What is a stay interview?

A stay interview is a structured one-on-one conversation between a manager and a current employee designed to understand what is keeping the employee engaged, what risks exist to their continued tenure, and what specific changes would most strengthen their commitment to staying. It is distinct from a regular one-on-one in that it is explicitly focused on the retention question, and from an exit interview in that it happens before the departure decision is made — while the information gathered can still change the outcome.

What is the purpose of a stay interview?

The purpose is to surface the specific, individual retention levers that no aggregate survey can identify — what this particular employee values most, what is frustrating them, what career development they want that they're not getting, and what conditions, if they developed or persisted, would eventually drive them to leave. The information produced by a stay interview is actionable in a way that aggregate survey data is not, because it is specific to one person's experience and can be directly addressed by one manager's behavior and decisions.

How is a stay interview different from an exit interview?

An exit interview collects feedback from an employee who has already decided to leave — useful for improving conditions for remaining employees, but unable to retain the person being interviewed. A stay interview collects the same type of feedback from an employee who is still present, at a point where the information can still change the outcome. The stay interview is the exit interview moved earlier in the timeline, before the departure decision is made rather than after.

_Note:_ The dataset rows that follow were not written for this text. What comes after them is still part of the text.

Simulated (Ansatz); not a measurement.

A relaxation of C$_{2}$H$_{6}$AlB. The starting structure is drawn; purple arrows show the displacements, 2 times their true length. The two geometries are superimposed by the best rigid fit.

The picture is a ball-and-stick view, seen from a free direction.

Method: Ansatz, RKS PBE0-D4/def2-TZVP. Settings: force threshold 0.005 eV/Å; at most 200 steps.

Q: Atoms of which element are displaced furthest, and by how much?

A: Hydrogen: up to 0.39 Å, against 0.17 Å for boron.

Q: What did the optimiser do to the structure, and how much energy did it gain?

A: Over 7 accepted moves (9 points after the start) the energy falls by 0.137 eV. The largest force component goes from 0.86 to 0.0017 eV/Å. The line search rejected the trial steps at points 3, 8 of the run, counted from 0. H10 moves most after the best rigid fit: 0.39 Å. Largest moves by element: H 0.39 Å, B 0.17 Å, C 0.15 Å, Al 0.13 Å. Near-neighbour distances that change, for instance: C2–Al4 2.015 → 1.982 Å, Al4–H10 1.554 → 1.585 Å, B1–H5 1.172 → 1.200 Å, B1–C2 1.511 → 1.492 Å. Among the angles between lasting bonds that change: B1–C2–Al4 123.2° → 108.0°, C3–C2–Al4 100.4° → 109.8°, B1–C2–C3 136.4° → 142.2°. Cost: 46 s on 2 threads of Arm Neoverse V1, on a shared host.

Who should conduct stay interviews?

Direct managers in almost all cases. The manager relationship is the most important factor in most employees' day-to-day experience and the variable most consistently correlated with voluntary departure. The manager is also the person most positioned to act on what the stay interview surfaces. HR-conducted stay interviews can supplement manager-conducted ones for employees who have specific concerns about their manager relationship, but they are not a substitute for the direct manager having the conversation.

How often should you conduct stay interviews?

Twice a year is the right cadence for most managers and most high-value employees. More frequently risks the conversation feeling like monitoring. Less frequently means conditions that emerged in the past six months may have already driven a departure decision before the next conversation arrives. The cadence should be consistent regardless of whether any specific retention concern exists — stay interviews conducted as routine practice produce more honest information than those triggered by visible warning signs, because they happen in the context of genuine investment rather than damage control.

What questions should you ask in a stay interview?

The most useful stay interview questions cover five areas: what the employee values most about their current role and team, what frustrations or friction points are affecting their day-to-day experience, what their career development aspirations are and whether the current role is serving them, what their relationship with their manager is like from their perspective, and what would most likely cause them to consider leaving. Always include at least one departure risk question — "if you were going to leave within the next year, what would most likely be the reason?" — because that is the question most likely to surface the specific retention intelligence the format is designed to produce.